The United Nations said more than 100 girls and women had come forward with new sexual abuse accusations against international peacekeepers in the Central African Republic.
UN spokesman Stephane Dujarric said the alleged victims of sexual abuse had been interviewed by a UN team in Kemo prefecture, east of the capital Bangui, and the majority of them were minors.
AIDS-Free World, a US-based organization which first reported the new allegations, said some abuses were committed as recently as last month (March).
The advocacy group also said at least three girls had reported that they had been taken to a French military camp, tied up, undressed and forced by a commander to have sex with a dog.
The organization's co-director, Paula Donovan, told DW in an interview that the international community should set up a special tribunal to deal with such abuses.
DW: What do these fresh allegations tell us about the conduct of the peacekeepers?
Paula Donovan: There is such a culture of impunity and a lack of any sort of prosecution for these crimes, whether they were committed by UN troops, by UN police, by UN staff or by other forces from France, the African Union and the European Union who are working as peacekeepers. There simply is no justice, and the deeper you dig the more cases you find.
It is not the first time such allegations have come up. Should we conclude that the UN does not take the matter seriously?
I think what we need to conclude at this point is that regardless of how serious the UN claims to take the matter, they are not accustomed to working quickly. They cannot work effectively, and they are in a conflict of interest. They are concerned with their reputation because they are the ones who are causing this problem, and they are also concerned about demonstrating that they're solving the problem they have caused. So you can never be on the side of the victims and at the same time put the same victims at risk.

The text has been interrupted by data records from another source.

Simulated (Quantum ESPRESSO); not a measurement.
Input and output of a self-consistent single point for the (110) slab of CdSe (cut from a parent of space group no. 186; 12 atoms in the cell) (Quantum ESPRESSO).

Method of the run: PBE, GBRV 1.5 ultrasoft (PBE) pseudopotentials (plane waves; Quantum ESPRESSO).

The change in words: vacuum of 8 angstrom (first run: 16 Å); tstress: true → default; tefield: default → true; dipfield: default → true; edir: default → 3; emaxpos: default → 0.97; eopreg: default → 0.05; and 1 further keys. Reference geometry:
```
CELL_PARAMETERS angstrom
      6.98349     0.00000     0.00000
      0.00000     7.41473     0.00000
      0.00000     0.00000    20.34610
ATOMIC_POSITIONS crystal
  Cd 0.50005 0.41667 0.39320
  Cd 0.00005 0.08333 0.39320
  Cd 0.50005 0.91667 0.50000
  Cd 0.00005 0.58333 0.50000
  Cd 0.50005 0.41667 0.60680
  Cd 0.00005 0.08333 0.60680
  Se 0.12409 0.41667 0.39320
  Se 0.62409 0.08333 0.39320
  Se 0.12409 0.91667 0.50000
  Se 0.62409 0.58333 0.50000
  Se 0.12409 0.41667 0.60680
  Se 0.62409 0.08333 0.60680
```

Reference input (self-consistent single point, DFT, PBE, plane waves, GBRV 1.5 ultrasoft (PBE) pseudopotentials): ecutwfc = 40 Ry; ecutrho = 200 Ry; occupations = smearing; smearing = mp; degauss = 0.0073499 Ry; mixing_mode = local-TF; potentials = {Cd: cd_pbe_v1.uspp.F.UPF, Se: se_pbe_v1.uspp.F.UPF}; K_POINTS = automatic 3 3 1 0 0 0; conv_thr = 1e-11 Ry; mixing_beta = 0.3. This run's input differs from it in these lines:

It is reported that some victims left the area becase they were being stigmatized by the community. What is the fate of these girls?
That's right. There is completely lack of transparency on the part of the United Nations. We got the leaked information that was sent to various headquarters in the UN saying that these girls had been interviewed, but there was not a single word about what happened to those girls, what kind of support or protection those girls were provided with immediately when the UN interviewed them.
All the alleged perpetrators of previous abuses have reportedly left CAR, returning home in 2015. Is there any hope that they will be brought to book?
I don't have a single shred of hope that justice will be served in any of those cases.
MINUSCA is not the first international mission where such abuses have occurred. How can similar cases be prevented in the future?
An international judiciary or sort of criminal tribunal must be set up the minute the United Nations Security Council authorizes a peacekeeping operation. Just as those countries appeal for help on the military side, they should also be given assistance by the international community to set up a tribunal that can deal with these cases immediately. Then people will know that when they come forward, these cases will be addressed immediately by impartial people.
Paula Donovan is the co-director of AIDS-Free World and its Code Blue campaign.